I am fond of the plays written by Shakespeare, and by extension, those written by his near contemporary (and alleged ghostwriter) Kit Marlowe. The audiences at the time enjoyed a bit of gore, for instance, and so Titus Andronicus (Shakespeare’s equivalent of a Road Runner cartoon), with its rapes, dismemberments, murders, and cannibalism, is particularly amusing.
So too are some of the purported histories Shakespeare and Marlowe wrote. Richard III, for instance, features the king’s brother being drowned in a tub of malmsey (a type of cheap alcoholic drink) whilst imprisoned in the Tower of London. Marlowe’s Edward The Second features the killing of the deposed king by having his bowels burned out with a red hot poker, a scene which would have probably delighted contemporary audiences.
But for all the gore of Elizabethan drama, the reality was not much cleaner. There have been many executions of relatives of kings in actual history. Two of Henry VIII’s queens, most famously Anne Boleyn, but also the hapless Catherine Howard, were beheaded in the Tower of London. This was, given the times, much cleaner and easier than divorce, given how much trouble Henry had with that earlier on in his love life. Lady Jane Grey, who was the figurehead of an attempted coup d’teat, also was beheaded after her reign failed to eventuate.

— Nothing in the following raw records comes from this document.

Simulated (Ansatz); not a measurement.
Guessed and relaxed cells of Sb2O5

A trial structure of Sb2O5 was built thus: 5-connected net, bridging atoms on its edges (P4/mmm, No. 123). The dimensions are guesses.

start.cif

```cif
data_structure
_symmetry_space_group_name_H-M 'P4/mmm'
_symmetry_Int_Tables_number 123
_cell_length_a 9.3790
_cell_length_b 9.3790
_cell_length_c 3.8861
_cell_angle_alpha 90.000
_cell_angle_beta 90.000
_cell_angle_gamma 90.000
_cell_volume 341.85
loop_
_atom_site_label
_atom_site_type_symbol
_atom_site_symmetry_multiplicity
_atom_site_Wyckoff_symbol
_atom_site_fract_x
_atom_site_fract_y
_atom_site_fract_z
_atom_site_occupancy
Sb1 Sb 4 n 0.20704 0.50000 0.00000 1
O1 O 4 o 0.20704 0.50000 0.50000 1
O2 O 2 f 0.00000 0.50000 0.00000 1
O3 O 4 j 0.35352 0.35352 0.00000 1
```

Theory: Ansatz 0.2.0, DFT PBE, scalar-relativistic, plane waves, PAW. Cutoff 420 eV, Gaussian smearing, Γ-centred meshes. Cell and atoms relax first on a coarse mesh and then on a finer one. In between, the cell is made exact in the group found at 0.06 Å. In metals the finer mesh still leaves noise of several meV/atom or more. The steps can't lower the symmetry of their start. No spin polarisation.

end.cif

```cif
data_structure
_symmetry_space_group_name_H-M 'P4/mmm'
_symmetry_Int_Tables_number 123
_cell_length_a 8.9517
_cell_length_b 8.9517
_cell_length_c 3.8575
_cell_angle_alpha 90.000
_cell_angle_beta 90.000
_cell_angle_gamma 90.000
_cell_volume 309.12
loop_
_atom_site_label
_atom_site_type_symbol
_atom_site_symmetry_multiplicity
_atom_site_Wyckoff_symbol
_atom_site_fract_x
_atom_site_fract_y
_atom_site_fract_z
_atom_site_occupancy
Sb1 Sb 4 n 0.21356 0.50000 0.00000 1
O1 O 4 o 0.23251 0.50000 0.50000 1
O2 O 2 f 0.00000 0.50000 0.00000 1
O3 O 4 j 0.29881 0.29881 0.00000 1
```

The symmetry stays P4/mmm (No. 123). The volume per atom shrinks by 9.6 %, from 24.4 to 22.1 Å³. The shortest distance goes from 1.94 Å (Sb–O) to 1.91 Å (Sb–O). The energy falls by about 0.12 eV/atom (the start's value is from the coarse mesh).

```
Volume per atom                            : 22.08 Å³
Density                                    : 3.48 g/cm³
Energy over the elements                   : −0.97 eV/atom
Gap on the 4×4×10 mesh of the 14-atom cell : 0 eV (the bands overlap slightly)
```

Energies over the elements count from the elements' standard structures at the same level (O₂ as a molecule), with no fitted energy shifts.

So too Mary Queen of Scots, someone too dangerous to allow to live, despite being cousins of the Queen Regnant and mother of Elizabeth’s eventual successor.
The lesson that we can take away from history is that if you were a royal, and you were an embarrassment to the sovereign, the cleanest and easiest way to end the embarrassment was with a headsman and a sharp axe.
Doing so inside the Tower kept it discreet. After all, a royal was not a common criminal, and to treat them as such would diminish the status and place of the Sovereign himself.
Which brings us to the arrest a couple of days ago of the Andrew Formerly Known As Prince, for questioning relating to allegedly corrupt practices relating to his former role as a trade envoy for the United Kingdom.
He is the brother of the King and the favourite son of our Late Beloved Queen. He is also a living and breathing embarrassment, who could very well face extradition to the USA to face child sex related charges if it were not that most of the American political establishment, including President Trump, is closely implicated in the entire Epstein scandal. It is not in the interests of the American establishment to extradite him and have him answer for those allegations in open court.
But his alleged misconduct in enriching himself in a public office in the UK as a trade envoy is another matter. The evidence appears prima facie strong enough that the police feel obliged to detain and question him, bringing forth the prospect that he could face public trial and imprisonment, despite his former status as a prince and a senior member of the Royal Family.
In the golden days, which our King might now be nostalgically harkening back to, a beheading was a quick and clean way of ridding oneself of such embarrassments. So too would the Prince of Wales be thinking this way, given that in his early childhood, he did tell a kindergarten teacher when having a tantrum that, when he was king, he would get his knights to cut off her head.
Of course ordering ‘Off WIth His Head’ as one of the Queens in Alice In Wonderland is not realistic in this day and age. But is it too late to arrange a car accident in Paris?